NOTE: This discussion was originally classified as "hosted" but has now been moved to the "member initiated" category.  In the view of the OC Stewards, what is taking place here is a debate rather than dialogue.  In a "hosted" discussion here at OC.org, we request that balanced participation be encouraged and that regular summaries occur recognizing all the views being presented.  

While we have no objections to people using the OC forum to engage in debates, as long as they don't cross the line into personal attacks, such discussion is not what we are seeking in the "hosted" category.  

Ben Roberts
12/31/11

We are delighted to have Occupy Cafe member Mark E. Smith offer this hosted discussion on the provocative idea of an "election boycott."  
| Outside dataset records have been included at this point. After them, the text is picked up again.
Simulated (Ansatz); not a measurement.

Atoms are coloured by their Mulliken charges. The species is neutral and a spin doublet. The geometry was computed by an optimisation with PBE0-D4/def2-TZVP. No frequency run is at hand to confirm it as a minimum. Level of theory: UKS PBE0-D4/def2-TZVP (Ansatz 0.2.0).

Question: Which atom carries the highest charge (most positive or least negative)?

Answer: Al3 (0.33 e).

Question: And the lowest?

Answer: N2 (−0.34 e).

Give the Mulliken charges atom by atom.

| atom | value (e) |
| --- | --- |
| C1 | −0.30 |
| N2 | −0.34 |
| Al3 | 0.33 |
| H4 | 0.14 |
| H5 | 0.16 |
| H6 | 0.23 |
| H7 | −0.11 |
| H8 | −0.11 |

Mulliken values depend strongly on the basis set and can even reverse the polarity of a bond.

As "host," Mark will strive to keep the conversation orderly, offer regular summaries of the perspectives being presented and encourage balanced participation among all those who are engaged.  Here's Mark's initial summary:

An election boycott is the only known way to nonviolently delegitimize a government. It doesn't overthrow the government, it simply denies it the consent of the governed so that the government can no longer claim to have the people's consent. Among the many forms of noncompliance, such as removing money from big banks, boycotting corporate brands, withdrawing from the system and creating alternative systems, learning to live on less so as not to have to pay taxes, etc., refusing to vote can be one of the most crucial and effective tactics.

Thank you, Mark, for volunteering your services as "host!"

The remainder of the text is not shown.